1. He wants you to be your own person
I feel bad that my dad doesn’t have anyone to go hunting with him anymore. He grew up going with his own father, but neither my siblings nor I took to it. We’re happy to go hiking, fishing, and camping, but hunting buddies? It just never happened.
And I don’t think he minds. At least, if he minds he doesn’t show it.
My dad doesn’t complain.
I’m sure he had hopes and dreams for each of his kids. Maybe he wanted us to work in chemistry and engineering like he does. Maybe he wanted us to be outdoorsy like him. Maybe he wanted us to like hunting and golf and the Tigers, because those are things he likes.
Some of those things happened, and some didn’t.
But whether they happened or not, he never pressured us to do them. He let us be independent. We are and always will be his kids, but we’re more than that because he let us be our own people too.
My dad is a wise, reserved man. He’s not an advice-giver. He’s an advice-liver.
He didn’t tell us who to be. What he did was instill values and ideas that shaped who we’ve become.
2. He lets you pick the music
Here are a few things my dad did:
He coached our soccer and baseball teams, and even when he wasn’t coaching, came to many of our games. I don’t know how he made the time, but he did.

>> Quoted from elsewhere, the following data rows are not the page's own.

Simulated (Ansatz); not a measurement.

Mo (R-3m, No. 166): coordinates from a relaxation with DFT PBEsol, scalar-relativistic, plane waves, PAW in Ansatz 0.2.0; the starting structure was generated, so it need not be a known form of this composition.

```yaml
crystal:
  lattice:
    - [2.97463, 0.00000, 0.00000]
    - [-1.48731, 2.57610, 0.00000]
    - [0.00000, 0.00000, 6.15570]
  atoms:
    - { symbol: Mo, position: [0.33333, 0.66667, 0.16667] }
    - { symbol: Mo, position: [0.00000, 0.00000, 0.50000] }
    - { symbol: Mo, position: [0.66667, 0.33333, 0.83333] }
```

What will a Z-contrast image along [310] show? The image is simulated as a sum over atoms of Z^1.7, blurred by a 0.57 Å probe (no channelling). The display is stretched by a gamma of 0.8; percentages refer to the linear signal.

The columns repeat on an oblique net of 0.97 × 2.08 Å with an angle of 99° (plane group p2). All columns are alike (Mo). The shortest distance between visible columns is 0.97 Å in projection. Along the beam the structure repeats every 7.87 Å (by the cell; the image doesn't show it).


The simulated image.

He worked long hours, got home in time for dinner, then immediately jumped into helping us with our calculus and chemistry homework. Whenever he didn’t know how to do a problem set – which was rare – he took the time to figure it out so he could teach us.
He prayed with us every night for years.
He took us places. Vacations out West and to Gettysburg and Disney World, but also day-to-day places like the ice cream shop and church on Sundays. And he let us listen to the music we wanted in the car, even though I’m sure it’s not what he would’ve picked.
He got in the passenger seat in the parking lot of the community college and taught me how to drive stick. He did the same when I needed help parallel parking, enduring my angry, irritated cries to help me when he could have been at home watching a baseball game.
He read, mowed the lawn, made crepes and grilled burgers, split wood, never ate the last cookie, cut down Christmas trees, played croquet and tennis with us, asked us how school was. Role model things.
He taught me how to tie flies. He played chess with me. He took each of his kids on one-on-one trips. He threw us fly balls and showed us how to make good pinewood derby cars. He resisted saying, “Oh, just let me do it!” even when he could have done it much faster and better. He said — and still says — he loves us.
My dad did not tell me what it is to be a good husband, or what it means to have a good work ethic, or how to be content in life, or how to treat people, or how to lead a family, or even, really, how to love God. But I learned those things from him all the same. Because he did them. He does them.
And I did a bad job appreciating most of it.
I’m sure I said thank you – sometimes – but in hindsight I know I didn’t appreciate it enough.
I think it first started to sink in when I went off to college. After 17 years, on my first night being permanently out from under my parents’ roof, I wasn’t thinking about school or girls or the future; I remember thinking about my dad, and how much he’d done to get me here, and how sitting with him at the dinner table or in the living room would never again be part of my daily routine.
I’m sure I still don’t know how much it cost to be such a good father. I’m sure I still don’t appreciate him enough. But gradually I’m grasping it more and more, just how much he does and gives and sacrifices.
3. He’d drive 12 hours in a blizzard in the middle of the night
Sometimes it’s actually annoying having a really good father, because really good fathers always turn out to be the hero. Not because they’re trying to impress anyone, but, I guess, because it’s who they are.
I remember once my family was driving down to Columbus, Ohio, to visit one of my brothers. The car broke down about halfway and, handyman that he is, my dad couldn’t fix it. We called my brother to come pick us up, and my dad decided he would go all the way back to Michigan with the car, get it fixed, then drive all the way back to Columbus early the next morning, all to save my brother the trouble of the same drive a few days later.
Honestly, I was irritated. Why did my dad have to do “the most right thing” when the alternative would have been fine? Why did he have to make things harder for himself to keep things from being harder for his kids? Why did he have to be the hero when he could have taken a day off?
Because he loves his family. Because he sacrifices himself.
My dad would drive across the country in a snowstorm if it would help his family, even if we didn’t ask him to. And that’s just one way I know I’ve got a really, really great dad.
It can be annoying to see someone sacrifice their own well-being for another. It’s not fair. It’s not necessary.
And yet, it’s the best kind of fatherly.